Island curators gave the Massachusetts Democrat and a visiting U.S. delegation a rare guided tour inside the modest but graceful Finca Vigia, a hilltop estate that is surrounded by lush tropical fruit trees and boasts panoramic views of the Havana skyline.

Both the United States and Cuba, where Hemingway lived from 1939 to 1960 and wrote much of "The Old Man and the Sea" and other works, claim the man known affectionately as "Papa" as a favorite son. McGovern said that kind of common ground can help bridge the often-bitter divide between Cold War foes Havana and Washington.

"Hemingway has always brought people together," McGovern said. "He transcends politics, and one of the points that I want to make today is that if Cubans and Americans can come together in a constructive way and do this, to help preserve a house and all its contents, then there's no limit to what we can do if we work together."

Scholars from both countries have been working together for more than a decade to preserve the home and its trove of documents, everything from bar bills and bullfighting tickets to personal notes and recipes.

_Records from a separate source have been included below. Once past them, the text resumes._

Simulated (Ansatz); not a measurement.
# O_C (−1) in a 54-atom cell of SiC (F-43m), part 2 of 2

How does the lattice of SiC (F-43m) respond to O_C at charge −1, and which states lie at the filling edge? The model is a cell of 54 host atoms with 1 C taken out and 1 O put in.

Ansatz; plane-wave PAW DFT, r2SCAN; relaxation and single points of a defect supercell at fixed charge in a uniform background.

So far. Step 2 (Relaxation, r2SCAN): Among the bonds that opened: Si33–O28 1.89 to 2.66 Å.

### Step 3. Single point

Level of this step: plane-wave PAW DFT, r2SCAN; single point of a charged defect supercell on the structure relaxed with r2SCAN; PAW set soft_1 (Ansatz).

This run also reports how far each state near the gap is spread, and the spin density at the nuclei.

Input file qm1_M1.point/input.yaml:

Last month, thousands of digital scans of Hemingway's Cuba papers were made available at the John F. Kennedy Presidential Library and Museum in Boston. The library is home to the world's biggest Hemingway collection, including 90 percent of his manuscript material.

The collection in Cuba includes items such as the insurance for Hemingway's 1941 Plymouth station wagon, his local firearms license and the telegram notifying him that he had won the 1954 Nobel Prize for Literature.

"We are working to preserve the Hemingway collection for our children's children, and for our grandchildren's grandchildren," said Ada Rosa Alfonso, director of Finca Vigia.

The writer's fourth and last wife, Mary Welsh Hemingway, donated the estate in San Francisco de Paula, about a half-hour drive outside of Havana, to the Cuban government in 1961 shortly after he committed suicide in Idaho.

In recent years the house was in danger of collapse, prompting U.S. and Cuban scholars to launch a restoration project. Today, historians say they have preserved Finca Vigia more or less just as "Papa" left it.

At least a dozen animal heads are mounted on the walls, a tribute to his enthusiasm for trophy hunting. On a living room table sit the same half-full liquor bottles that were there more than five decades ago. Still legible in the bathroom are scribbled notes on a wall where Hemingway kept track of his weight, blood pressure and pulse each day.

"Everyone talks about the documents," said Gladys Rodriguez, former director of Finca Vigia and a leading Cuban expert on Hemingway. "But if we keep in mind that Hemingway wrote on the very walls, the home itself becomes a tremendous document. ... It is the testimony of everything Hemingway did."